About the Conference
On 8 March 2017, APSCA hosted an international conference on Enhancing CX with Digital Commerce at RETAILTECH JAPAN, focusing on how to combine payments with an enhanced customer experience to create a new end-to-end shopping experience that begins with a consumer's initial interest in a product, through research, purchase and engaging with the brand as a customer.

The theme was "Building Payments into the Shopping Experience" and the following issues were explored:

Customer Experience and Retail Payments
NFC: Shaping the Future of the Connected Customer Experience
From Payments to a Buying Experience
The Whirlpool of Mobile Payments


Rethinking Digital Payments
Changing the Way Consumers Pay
Host-based Card Emulation for NFC-F
Simplicity & Security, Better Ways to Pay...


The Future of Payments
Future of Payment - Today and Beyond Tokyo 2020
Mobile Authentication and Customer Experience
Digitization of Commerce, Challenges & Solutions...



CONCLUSIONS
Below are some of the conclusions from the Enhancing CX with Digital Commerce conference. The full set of conclusions is available on the APSCA website. You will be asked to sign in to your APSCA User Account to download the conclusions. If you are unable to access your user account, please contact Echo Zhao at the APSCA office echo.zhao@apsca.org

Customer Experience and Retail Payments
  • NFC specifications enable user-initiated, two-way communication between two electronic devices. QR codes are static data that only support one way communication.
  • NFC is a set of globally interoperable specifications. NFC also underpins globally interoperable mobile contactless payment standards and is now harmonised for transport ticketing.
  • As of today, a smartphone reading a QR code printed on a merchant point-of-sale has no way to verify that the QR code is genuine and does not contain fraudulent or malicious data.
  • Today there are no globally interoperable specifications for QR code-based payments. If and when they arrive they are unlikely to be based upon smartphones reading printed QR codes.
  • Adoption of NFC mobile payments by consumers appears relatively slow, even in markets where contactless payments acceptance and contactless card usage has reached momentum.
  • The payments industry needs to understand that consumers do not want a payment experience - they want a buying experience. Mobile payments must be more than payments.
  • The mobile payments experience should integrate payment cards, loyalty cards, receipts, coupons, gift cards and other benefits provided to the customer before and after purchase.
  • Rambus is proposing a Unified Payment Platform that is a digital retail wallet aimed at merchants, rather than a digital financial payment product aimed at bank card issuers.
  • Digital retail wallets would enable customers to store and easily access loyalty cards, gift cards, coupons and promotions while saving retailers the cost of issuing these products.
  • In-aisle checkout using a retailer's digital wallet may be the future of the fastest possible and lowest cost checkout that offers customers the best experience and levels of satisfaction.
  • In the gradual shift from plastic payment cards to widespread adoption of mobile payments there may be other intermediate form factors that will serve the needs of customers.

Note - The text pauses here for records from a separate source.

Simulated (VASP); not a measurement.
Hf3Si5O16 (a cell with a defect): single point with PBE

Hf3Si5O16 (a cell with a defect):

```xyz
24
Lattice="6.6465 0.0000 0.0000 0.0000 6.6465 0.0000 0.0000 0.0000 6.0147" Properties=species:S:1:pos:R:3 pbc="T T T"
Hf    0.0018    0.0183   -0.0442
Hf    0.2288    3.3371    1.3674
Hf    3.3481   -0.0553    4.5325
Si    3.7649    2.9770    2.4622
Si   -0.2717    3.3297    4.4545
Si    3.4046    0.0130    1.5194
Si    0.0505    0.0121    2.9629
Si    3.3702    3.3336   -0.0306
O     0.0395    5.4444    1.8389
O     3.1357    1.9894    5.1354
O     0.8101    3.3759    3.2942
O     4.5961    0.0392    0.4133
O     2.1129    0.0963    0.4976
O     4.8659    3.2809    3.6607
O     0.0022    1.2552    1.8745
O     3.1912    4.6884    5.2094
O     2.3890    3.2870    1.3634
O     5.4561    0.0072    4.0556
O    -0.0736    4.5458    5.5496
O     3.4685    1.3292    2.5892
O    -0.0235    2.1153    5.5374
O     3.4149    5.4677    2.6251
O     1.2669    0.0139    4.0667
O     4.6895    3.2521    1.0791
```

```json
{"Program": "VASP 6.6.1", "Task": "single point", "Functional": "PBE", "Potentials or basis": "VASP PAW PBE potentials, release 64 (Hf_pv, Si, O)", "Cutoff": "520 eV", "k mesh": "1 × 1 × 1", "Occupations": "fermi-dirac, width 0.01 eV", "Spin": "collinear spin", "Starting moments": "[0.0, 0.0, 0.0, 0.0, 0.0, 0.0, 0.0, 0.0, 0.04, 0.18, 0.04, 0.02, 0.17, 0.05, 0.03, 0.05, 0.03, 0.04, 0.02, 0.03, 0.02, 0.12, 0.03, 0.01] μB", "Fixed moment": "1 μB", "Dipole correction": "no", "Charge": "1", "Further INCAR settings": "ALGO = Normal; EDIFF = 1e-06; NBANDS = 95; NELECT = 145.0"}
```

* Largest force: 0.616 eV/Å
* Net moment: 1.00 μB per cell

Rethinking Digital Payments
  • The progress of deploying terminal infrastructure for accepting contactless payments is still slow in contrast to the rapid consumer adoption of mobile NFC-compliant devices.
  • A key objective of innovative digital payments products for connected mobile devices is to simplify the payment process and provide a less intrusive and frictionless customer experience.
  • Mastercard is developing digital payments solutions aimed at minimising customer interaction, reducing waiting time and delivering additional convenience in a wide range of scenarios.
  • Sony has now developed host-based card emulation (HCE) for NFC-F which is supported in Android 7.0 and based on the FeliCa communication technology deployed nationwide in Japan.

The Future of Payments
  • In Japan the payments industry is now deploying a contactless payments infrastructure to prepare for the arrival of visitors from around the world for the Tokyo 2020 Olympics.
  • Payment schemes see the Tokyo Olympics as an opportunity to roll out a contactless payments infrastructure that will also support contactless cards and NFC mobile phones in Japan.
  • Visa believes that in Japan today the convenience and simplicity of contactless payment cards are more suited to low value payments than mobile contactless payments.
  • Connected digital devices provide more options to authenticate customers through what they know (a PIN), what they are (biometrics) and what they have (the device ID "fingerprint").
  • Rapid smartphone proliferation is driving payments industry adoption of biometrics for authenticating customers but there is not enough consideration of how to revoke biometrics.
  • Authentication of mobile payments will need to add further decision data to score payments risk such as the location of customers and their previous payment history and profile.

Driving Digital Commerce with an Integrated and Improved Customer Experience
  • There may be few improvements that can be made to the payment transaction itself to offer an enhanced shopping experience for customers using mobile payments products and services.
  • Widespread adoption of connected digital devices is offering more customer touch points before and after payment that are better opportunities for enhancing customer experience.
  • Most of these touch points are more easily available to retailers, Internet commerce companies and brands, than to payment card issuers and payment services providers.
  • The recently launched "Amazon Go" trial appears to deliver a revolutionary customer experience but will be difficult to evaluate without feedback from real customers.
  • Mainstream retailers are likely to take a more conservative approach to introducing "walk out - no checkout" systems in their stores than an Internet company like Amazon.
  • Intermediate improvements that serve to simplify and reduce the friction of payment, purchase and checkout are likely before an "Amazon Go" experience can be widely deployed in-store.
  • The best example of an unintrusive digital payment today may be Uber, where fare payment is completed by the mobile application automatically when the customer completes the trip.